If you use Excel, you can search the free templates with “cash flow” to get the one in the image above. Or, you can go to the Web and search for “free cash flow projection spreadsheet.” You’ll find one or more. The sheet will have both the in and out cash flows, but the out side is the topic of another article. These are the common cash-in items you may have in your business.
Cash Sales
Though this may seem simple, as you just try to sell as much as you can during the period, you do have tools at your disposal to increase cash sale amounts without necessarily increasing the number of cash sales.
Bundling
You’ll see this a lot online. You’re about to order an item and you get a popup or sidebar offer of related items to increase the size of your order. You may be offered a discount for multiples, or the discount is based on dollar volume, or you get a BOGO, (Buy One Get One) free offer.

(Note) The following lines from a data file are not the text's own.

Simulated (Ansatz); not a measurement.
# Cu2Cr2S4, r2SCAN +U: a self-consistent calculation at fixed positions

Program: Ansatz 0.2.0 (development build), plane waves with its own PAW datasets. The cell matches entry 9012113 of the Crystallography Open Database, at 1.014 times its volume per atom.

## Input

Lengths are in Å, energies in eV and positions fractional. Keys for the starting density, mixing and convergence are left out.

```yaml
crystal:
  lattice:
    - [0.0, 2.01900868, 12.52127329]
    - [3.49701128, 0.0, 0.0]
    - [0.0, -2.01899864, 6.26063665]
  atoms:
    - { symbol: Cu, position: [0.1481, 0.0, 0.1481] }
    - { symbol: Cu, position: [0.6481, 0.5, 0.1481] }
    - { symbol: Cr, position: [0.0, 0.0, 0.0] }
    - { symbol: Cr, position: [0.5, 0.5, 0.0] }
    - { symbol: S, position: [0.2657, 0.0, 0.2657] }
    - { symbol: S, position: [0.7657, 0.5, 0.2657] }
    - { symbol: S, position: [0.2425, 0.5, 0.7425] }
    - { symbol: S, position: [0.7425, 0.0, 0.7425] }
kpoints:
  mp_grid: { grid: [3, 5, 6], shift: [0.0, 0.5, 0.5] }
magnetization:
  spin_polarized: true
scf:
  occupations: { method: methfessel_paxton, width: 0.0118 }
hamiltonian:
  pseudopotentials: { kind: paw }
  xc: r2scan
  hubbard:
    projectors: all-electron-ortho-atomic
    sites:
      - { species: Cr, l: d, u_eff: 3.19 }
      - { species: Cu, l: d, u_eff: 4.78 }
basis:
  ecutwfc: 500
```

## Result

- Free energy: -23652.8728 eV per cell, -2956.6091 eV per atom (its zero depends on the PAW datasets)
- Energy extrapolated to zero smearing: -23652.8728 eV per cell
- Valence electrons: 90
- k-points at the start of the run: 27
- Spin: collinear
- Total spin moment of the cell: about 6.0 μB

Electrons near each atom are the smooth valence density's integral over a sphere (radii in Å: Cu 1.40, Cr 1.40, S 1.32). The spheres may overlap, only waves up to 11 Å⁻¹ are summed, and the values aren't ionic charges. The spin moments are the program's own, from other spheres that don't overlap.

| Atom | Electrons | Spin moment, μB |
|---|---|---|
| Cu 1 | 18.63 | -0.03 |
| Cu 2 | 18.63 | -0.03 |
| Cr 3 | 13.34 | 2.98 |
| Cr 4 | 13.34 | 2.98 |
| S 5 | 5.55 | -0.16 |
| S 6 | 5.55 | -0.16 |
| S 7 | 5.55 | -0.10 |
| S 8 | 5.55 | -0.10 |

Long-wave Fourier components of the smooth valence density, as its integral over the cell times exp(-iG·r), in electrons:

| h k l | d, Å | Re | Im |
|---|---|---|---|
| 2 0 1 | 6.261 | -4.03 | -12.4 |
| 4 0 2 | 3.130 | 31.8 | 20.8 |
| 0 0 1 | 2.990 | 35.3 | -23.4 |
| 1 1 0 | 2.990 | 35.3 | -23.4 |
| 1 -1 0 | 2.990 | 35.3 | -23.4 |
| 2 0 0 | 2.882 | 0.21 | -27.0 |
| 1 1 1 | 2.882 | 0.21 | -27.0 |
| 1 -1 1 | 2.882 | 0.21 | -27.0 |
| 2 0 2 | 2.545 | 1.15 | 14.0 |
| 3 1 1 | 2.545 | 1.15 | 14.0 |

You also see this a lot on TV offers, with the pitch finished, you’re offered a second one free, only being charged a fee for shipping and handling.
While you are discounting the sale of additional items using these strategies, you are increasing the dollar amount of the transaction. Your overhead hasn’t changed, though shipping may increase a little. You’re still spending the same amount for overhead, employee time, processing, packaging, etc.
When you think about it, if you have no idea if this customer will ever return to order additional items, why not give up a little bottom line money to increase cash into the business right away?
If you are a business with a lot of repeat customer buying, you may not want to use this strategy unless they’re buying the same things over and over again. You aren’t discouraging them from ordering these items again, instead you’re encouraging them to expand the items and dollar amounts of each order.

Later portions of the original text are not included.